But back to the most recent telephone call and the fun of speaking with said telemarketer.

Telemarketer: Can I speak with Mr. Shack please?

Jack: Can I tell him who is calling:

Telemarketer: It is a very important telephone call that is of a personal nature.

Jack: That is ok, I am personally acquainted with Mr. Shack and have seen him naked on many occasions.

Dead Silence (Is there any other kind)

Telemarketer: It is very important that I speak with him.

Jack: Ok, it is very important that you tell me who you are because I could lose my job if you do not.

Telemarketer: Sir, you may tell him that I am calling in relationship to his financial future.

Jack: I knew it, last night the fortune cookie said that money was in my future. Of course the first one said something about being tied up in a shoelace factory.
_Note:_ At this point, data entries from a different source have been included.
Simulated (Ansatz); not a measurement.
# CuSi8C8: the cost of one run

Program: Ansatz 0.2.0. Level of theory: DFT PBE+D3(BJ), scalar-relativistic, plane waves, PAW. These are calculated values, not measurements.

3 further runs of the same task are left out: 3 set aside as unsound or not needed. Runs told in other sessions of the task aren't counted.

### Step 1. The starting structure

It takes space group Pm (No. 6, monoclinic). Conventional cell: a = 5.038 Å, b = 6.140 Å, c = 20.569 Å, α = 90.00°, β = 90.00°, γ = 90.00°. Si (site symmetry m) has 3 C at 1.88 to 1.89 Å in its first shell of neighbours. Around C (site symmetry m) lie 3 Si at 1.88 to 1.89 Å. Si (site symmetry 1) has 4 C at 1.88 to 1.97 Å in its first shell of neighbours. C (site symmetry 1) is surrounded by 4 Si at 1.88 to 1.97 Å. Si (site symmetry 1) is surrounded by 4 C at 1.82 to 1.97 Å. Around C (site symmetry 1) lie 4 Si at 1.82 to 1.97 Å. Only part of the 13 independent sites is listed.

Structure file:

Telemarketer: Is he there?

Jack: Yes, let me get him.

(Pause, followed by me answering the phone. Don’t they recognize my voice.)

Telemarketer: Mr. Shack?

Jack: Yes?

Telemarketer: Excuse me, is this Mr. Shack? You sound just like the man I first spoke with.

Jack: That is because he is me and I am him and we are all together. Koo koo kachoo. I am the walrus.

Telemarketer: Ok. The reason I am calling is because Citibank would like to give you money to use on your home.

Jack: What is the interest rate?

Telemarketer: The what?

Jack: The interest rate?

Telemarketer: Umm, umm, umm

Jack: Skip ahead in your script and I am sure that you can find the numbers. Let’s talk turkey.

Telemarketer: I am confused.

Jack: That’s ok, I am tired. Nice to meet you. Now what about that interest rate.

(Droning of the telemarketer reading the script to me)

Telemarketer: And this is why Citibank would like to give you a no hassle home equity line.

Jack: Ok, can you send it to me by mail.

Telemarketer: What is your email address?

Jack: No, to my home address.

Telemarketer: What is your email address?

Jack: Do you know the words to I can’t Get No Satisfaction” by the Stones

Telemarketer: No.

Jack: What about ‘Jumping Jack Flash?’

Telemarketer: Is that a nickname?

Jack: No. It is a song, let me sing it to you.

Telemarketer: I apologize, but I am not sure that I understand the words.

Jack: That’s ok, I don’t think that Mick does either.

Telemarketer: Who is Mick?

Jack: How about a chorus of “Louie Louie?’ Most people don’t know the words to that either.

And then there was a click and a dial tone. I think that she hung up on me.